Here is my design feedback:
It should be clearly detectable by clients that an action server node crashed and was restarted. I implemented a work-around for this for our own action client libs (see in .net [1] and lua [2]) by detecting non-monotonously increasing sequence numbers of messages received on the status topic. Topic disconnect callbacks could unfortunately not be used in ROS1 for quick detection of disconnects since they were executed only after a pretty long timeout period. Maybe in ROS2 this can be done in a clean way.
During load tests of a action client implementation I observed a rare situation in which a goal was submitted but never actually reflected by the server. It is a bit artificially created but it can happen that a new action server crashes directly after a goal is submitted and then restarts but the non-monotonously seq check of the client (as described above) does not trigger since the async status topic subscription misses one of the first status messages, e.g. the client sees only increasing status messages while the newly created action server never mentions the goal. In my .net impl I added a check for this situation by counting status messages that are missing a goal waiting for ack, see [3]. If I remember correctly the caller_id of the status connect callback could not be used to detect the action server restart. Maybe also a problem of weak server-process-identity.
In general the initial handshake of ROS1 actionlib and the client/server identity handling is too brittle, e.g. very strange situations can be created if two or more action servers are started under the same name (topics).
It would be great if a new connection to an action server could be established within milliseconds. In ROS1 due to the async pub/sub mechanism and the dependency on the first status-message (server identity) the maximum connection frequency is pretty low, e.g. this is even noted in comments in the actionlib impl see for example wait_for_server().
From the server implementation perspective I remember that I made the mistake to call setAborted on a goal-handle before accepting it which did not work because setAborted must only be called in PREEMPTING or ACTIVE state. I am not sure if this complexity is really necessarly and to create an error when setAborted is called in PENDING state, e.g. setCanceled seems to be valid for most states.
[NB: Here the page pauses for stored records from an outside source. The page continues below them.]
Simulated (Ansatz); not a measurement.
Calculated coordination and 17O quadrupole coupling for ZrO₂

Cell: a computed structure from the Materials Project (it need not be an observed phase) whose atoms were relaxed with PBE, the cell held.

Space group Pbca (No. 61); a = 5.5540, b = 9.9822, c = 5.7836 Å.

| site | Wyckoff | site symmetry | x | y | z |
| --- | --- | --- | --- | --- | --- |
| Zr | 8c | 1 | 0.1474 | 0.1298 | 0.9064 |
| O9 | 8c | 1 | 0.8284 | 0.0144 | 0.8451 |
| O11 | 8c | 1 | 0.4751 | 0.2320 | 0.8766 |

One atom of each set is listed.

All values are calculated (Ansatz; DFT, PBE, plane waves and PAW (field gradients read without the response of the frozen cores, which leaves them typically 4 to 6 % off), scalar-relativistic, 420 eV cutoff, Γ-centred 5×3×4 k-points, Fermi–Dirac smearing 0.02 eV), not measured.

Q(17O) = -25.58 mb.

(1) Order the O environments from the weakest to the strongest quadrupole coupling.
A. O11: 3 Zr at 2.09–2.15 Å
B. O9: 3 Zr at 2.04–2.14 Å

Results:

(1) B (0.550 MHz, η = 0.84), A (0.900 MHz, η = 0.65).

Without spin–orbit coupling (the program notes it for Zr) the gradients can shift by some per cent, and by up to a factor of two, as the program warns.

Actions are one of the most important parts of ROS1 but they always felt a bit like an afterthought
As one of the original developers of actionlib, I can most definitely tell you that actionlib was an afterthought. Actionlib came much later (6-12 months-ish) than the development of topics & services. Eitan Marder-Eppstein and I weren’t sure whether actionlib would be useful beyond just move_base & the pr2_calibration stack, and there was a broader design decision to not force a complex, seemingly extraneous feature like actions to be part of the core ROS APIs, thus increasing the complexity of porting ROS to a new language. In hindsight, actions turned out to be pretty important to the ROS ecosystem
Design Feedback
I totally understand the benefits of keeping much of the internals of actionlib the same between ROS1 & ROS2 (ease of portability, easy of interoperability, etc). However, if you are considering making more drastic changes (which may be necessary given some of the additional features in the design doc), I’d seriously consider redefining the client state machine. As stands, implementing a SimpleActionClient is unnecessarily complex, since the SimpleActionClient states are not a straight reduction of the ActionClient states. This means that the simple action client needs to know about both the current action client state and the previous action client state in order to compute the current simple action client state (see diagram on the wiki actionlib/DetailedDescription - ROS Wiki).
Contributing
The Virtana team (www.virtanatech.com) has several early career roboticists who’d love to get more open source contributions under their belts. Once the ROS2 actionlib team gets more of the implementation & design firmed up, we’d love to pitch-in in places that might fit the “good first issue” label.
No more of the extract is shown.